From its colorful banderitas and antenna-studded hood to its stainless body with gaudy graphics and matching mud guards, the jeepney is grudgingly regarded as the King of the Road. It evolved from the American Jeep of World War II, the first batches converted into six-seat passenger rides carrying two passengers in front and two on each side at the back. With a little “bottom wriggling,” it carried eight, with the back seats seating three on each side.

This bantam-sized version started it all.  Soon, the back seats were extended to sit four, five, and then six on each side. The new-generation jeepneys are roaring mini buses, stretched to accommodate twenty or more passengers.

But the jeepney has seen better days, and the dull, unattractive versions that ply today’s streets are aberrations of the original. Because not too long ago some smart ass at the transportation office must have thought it a bright idea to color-ID jeepneys according to designated routes. So they did. With the makeover, the once colorful jeepney has turned dull and unappealing, a venerable old-timer now fit for retirement.
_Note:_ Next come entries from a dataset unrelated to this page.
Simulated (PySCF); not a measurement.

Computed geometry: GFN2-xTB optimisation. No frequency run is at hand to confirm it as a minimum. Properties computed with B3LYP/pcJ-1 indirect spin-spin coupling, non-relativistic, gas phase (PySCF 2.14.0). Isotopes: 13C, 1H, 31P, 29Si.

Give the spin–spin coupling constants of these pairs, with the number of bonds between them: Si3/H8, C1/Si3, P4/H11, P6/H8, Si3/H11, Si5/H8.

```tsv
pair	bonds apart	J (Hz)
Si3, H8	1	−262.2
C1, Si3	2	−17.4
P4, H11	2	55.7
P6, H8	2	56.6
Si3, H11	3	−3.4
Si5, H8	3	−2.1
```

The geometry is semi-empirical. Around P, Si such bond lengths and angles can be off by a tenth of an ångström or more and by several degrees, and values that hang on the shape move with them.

Heir apparent to the jeepney is the trike or tricycle. It comes in two basic models: the motorized and foot-powered. Only the motorized one is referred to as tricycle, the pedal-powered version is called pedicab or “padyak,” which describes the driver’s action as he pushes on the pedals. (My hometown vies for the title of “padyak capital” of the world, if you care to know.)

There’s another type, a converted tractor cart (with passenger seats) powered by a three-horsepower farm or marine engine. They’re called “kuliglig,” meaning crickets. Since they’re no longer used for tilling rice paddies or plying the seas, the “kuliglig” may have been designed for Metro Manila’s flooded streets.

Tricycles are ubiquitous creatures. They are the workhorses of the nation, ferrying goods, farm produce, construction materials, workers, housewives, tourists, schoolchildren, government employees, cops and robbers, poultry and livestock, chicken and Miss Piggy. The country would stand still without the tricycle and its variants.

Now comes the “singles.” With marketing savvy, two-stroke engine manufacturers from Japan, China and India have finally penetrated the local market with a motorcycle for solo riders. But we’re nobody’s fools so, like the jeepney, the “single” has evolved into a two- to four-rider vehicle. (Why we still call it “single” escapes me.)

Sometime back, the emergence of riding-in-tandem gangs carrying out their nefarious activities on board “singles” had cast doubt on their worthiness. But recently - with the advent of Grab, Ankas, Move It, Joyride, Lalamove and similar two-wheel transport schemes - the “singles” have staged a comeback. They’re now serious contenders for the title of King of the Road.

Monster busses had always ran roughshod over other vehicles, bullying every other vehicle and flying off their lanes just to get to the passengers in the next bus stop. They’d been the major cause of traffic jams. So not too long ago the bright boys of Transportation assigned them pit stops (which they promptly clogged), and built new terminals outside of the Metro to get them off the city’s streets. Didn’t work. Until they came up with the idea of the “bus carousel,” which assigned busses one exclusive lane in the middle of EDSA, keeping car owners and the multitude of singles away from mayhem. The “carousel” is proving its worth de-clogging EDSA’s notorious gridlock.

The Philcab, an enclosed passenger van, is for people who put a premium on passenger safety: every Philcab runs so tightly packed with passengers (protective human “airbags” around you) that injuring yourself during a collision is not possible. The Philcab has recently evolved into the Transportation Network Vehicle Service (TNVS), led by Grab, which is terrific if you don’t mind paying through the nose when you book one.

A smart way to compensate those who drive for a living is the uniquely Filipino “boundary” system. First, it makes entrepreneurs out of drivers; then, it makes hell drivers out of them. To beat the boundary - which is the fixed amount the driver pays the owner of the vehicle - he must outdrive every driver on the road, beat every red light, zigzag in and out of lanes, barricade streets where competitors might pass, and run over hapless pedestrians.

But if you think that the professional driver of public utility vehicles is all you have to avoid and worry about, you probably haven’t gone on a recent road trip out of town. If you have, you’ll soon realize that the private vehicle owner in his roaring SUV or pick-up - a Montero, Wrangler or Fortuner - is also out there to get you, road rage or no road rage. This daredevil will take the opposite lane of a two-lane highway on a brazen counter flow - racing past the long line of hurried motorists in their Kias, Wigos and the VW Beatle you’re driving.

All of which tells me that the title of “King of the Road” is still up for grabs.